Sylvia Puananiha’aheo Edgar

Hawaiian hula is an indigenous dance form accompanied by oli (chant) and mele (song).   The oli and the hula dramatize and accentuate the mele, which carries valuable information: history, genealogy, religion, geography, geology, etc.

There are many styles of hula which have been divided into two main categories. Kahiko (ancient), as performed before Western encounters with Hawaii, which is accompanied by traditional instruments such as the ipu heke, a double-headed gourd that keeps the beat for the hula and oli.  Hula as it evolved under Western influence in the 19th and 20th centuries is called ‘Auana, and is accompanied by musical instruments such as the guitar, the ‘ukulele, and/or the bass.

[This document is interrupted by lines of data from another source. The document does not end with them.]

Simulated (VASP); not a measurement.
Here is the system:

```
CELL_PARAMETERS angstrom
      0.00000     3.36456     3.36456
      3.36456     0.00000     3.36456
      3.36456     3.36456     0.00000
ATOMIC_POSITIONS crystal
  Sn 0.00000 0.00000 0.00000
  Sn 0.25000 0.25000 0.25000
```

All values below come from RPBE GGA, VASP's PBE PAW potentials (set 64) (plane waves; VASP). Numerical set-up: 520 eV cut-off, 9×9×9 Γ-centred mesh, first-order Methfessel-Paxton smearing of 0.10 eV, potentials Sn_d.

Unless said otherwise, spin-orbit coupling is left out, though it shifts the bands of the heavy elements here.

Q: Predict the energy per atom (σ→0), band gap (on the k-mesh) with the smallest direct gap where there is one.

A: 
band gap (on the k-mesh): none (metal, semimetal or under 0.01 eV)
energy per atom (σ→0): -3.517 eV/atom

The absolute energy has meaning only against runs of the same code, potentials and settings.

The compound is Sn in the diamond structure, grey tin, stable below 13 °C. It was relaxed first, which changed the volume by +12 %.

Sylvia Puananiha’aheo Edgar first learned ipu heke playing, chanting, and Hawaiian ceremony conducting from Haina Kalehualaha’ole Blaisdel in Oxnard, California, in 1975.  Sylvia studied intensively with him for 4 years and graduated as a Kumu Hula (hula teacher) under him.  After opening her own hālau (hula school), Hula Halau O Puananiha`aheo, Sylvia studied with, and eventually graduated as a Kumu Hula, under Frank Kawaikapuokalani Hewett, one of the most revered internationally recognized figures of Hawaiian performance. Sylvia is an accomplished teacher and producer of hula performance in her own rite, in both ancient and modern styles, but is also skilled in the rituals surrounding teaching, performance, and traditional transmission of hula from master to advanced student.

Sylvia was a master artist in ACTA’s Apprenticeship Program in 2013, working closely with her apprentice Rona Pualanina’auali’ioha Koe focusing on the ipu heke, while teaching music, chants, dance, and ceremonial aspects of Kahiko.